Postby udo.killermann » Sun May 06, 2012 4:28 pm

I am still using the previous version of Objective Basic on Snow Leopard and am curious about the current. So I installed Lion last week on a spare disc, downloaded XCode from the App Store. At least I thought so. In order to do this I had to upgrade Lion to the latest patch level. Installed XCode - this time successfully and at last installed the latest incarnation of Objective Basic (OB).

OK - now I am ready for a restart. What has changed, what is new and what has stayed the same, because it was already good?

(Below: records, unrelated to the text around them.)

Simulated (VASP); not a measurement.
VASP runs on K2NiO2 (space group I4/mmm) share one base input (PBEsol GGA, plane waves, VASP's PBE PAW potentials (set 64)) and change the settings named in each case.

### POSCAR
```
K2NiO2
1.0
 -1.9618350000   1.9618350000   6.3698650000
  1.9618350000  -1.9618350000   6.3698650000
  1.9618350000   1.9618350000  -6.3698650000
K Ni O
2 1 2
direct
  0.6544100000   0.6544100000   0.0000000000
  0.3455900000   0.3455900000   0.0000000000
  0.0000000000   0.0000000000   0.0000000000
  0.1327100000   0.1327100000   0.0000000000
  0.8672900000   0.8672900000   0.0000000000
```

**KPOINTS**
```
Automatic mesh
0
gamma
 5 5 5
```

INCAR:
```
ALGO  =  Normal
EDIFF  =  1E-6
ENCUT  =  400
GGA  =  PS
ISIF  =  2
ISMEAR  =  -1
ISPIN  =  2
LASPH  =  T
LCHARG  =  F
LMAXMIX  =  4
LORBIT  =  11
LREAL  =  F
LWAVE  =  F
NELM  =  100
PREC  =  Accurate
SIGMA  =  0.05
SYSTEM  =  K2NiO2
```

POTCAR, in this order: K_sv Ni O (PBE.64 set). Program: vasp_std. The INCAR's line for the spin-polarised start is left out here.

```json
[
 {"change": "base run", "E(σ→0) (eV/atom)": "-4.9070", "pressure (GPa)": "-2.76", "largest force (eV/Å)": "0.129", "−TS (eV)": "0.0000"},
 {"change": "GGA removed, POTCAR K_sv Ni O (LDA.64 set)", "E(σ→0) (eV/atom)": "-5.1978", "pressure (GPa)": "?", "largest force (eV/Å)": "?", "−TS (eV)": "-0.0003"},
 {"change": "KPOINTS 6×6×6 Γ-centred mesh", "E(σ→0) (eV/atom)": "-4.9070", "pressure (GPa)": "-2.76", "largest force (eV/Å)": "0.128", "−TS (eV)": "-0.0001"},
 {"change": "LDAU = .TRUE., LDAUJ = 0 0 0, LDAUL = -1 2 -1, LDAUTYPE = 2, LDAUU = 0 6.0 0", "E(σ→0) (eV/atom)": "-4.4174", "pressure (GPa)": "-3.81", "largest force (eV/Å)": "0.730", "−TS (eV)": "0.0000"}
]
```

The IDE looks pretty much the same it did in the previous version. Some menus are longer - especially the "Project" menu has grown substantially. Now you have entries for XCode as interface builder and property list editor as well. This is due to the fact, that Apple has reengineered the development tools from ground up (I'll come to this in a later post). Equally the "Help" menu has several more entries - again this is owed to Apple's tool reengineering.

In the previous Objective Basic you interacted with the IDE and Interface Builder. XCode didn't play a role in the development cycle. The compiler was called from the command line as a background process. And you ended up with a running application if your OB code was right and tight with the interface you designed and wired.

This time you need the integration with XCode, because there is only this tool and nothing else. Apple has unified the IDE similar to what Microsoft did years ago with Visual Studio. All other things are behind the scene and the programmer doesn't have to jump around. This is a little different if you are coding with OB - the IDE isn't part of XCode but tightly integrated.

All coding is done with the IDE. If you have to design the user interface and wire it up, you'll have to use XCode.

So to get a start with OB and programming for OSX, you'll have to master four different aspects:
  • Objective Basic as a programming language
  • Objective Basic IDE
  • XCode as Interface Builder
  • Cocoa as the underlying programming framework

A fifth aspect comes along the way: Object orientation is needed to understand the relations between the different classes available in Objective Basic. You'll need this knowledge even if you don't want to create your own classes. I'll try to cover these different aspects in postings during the next weeks.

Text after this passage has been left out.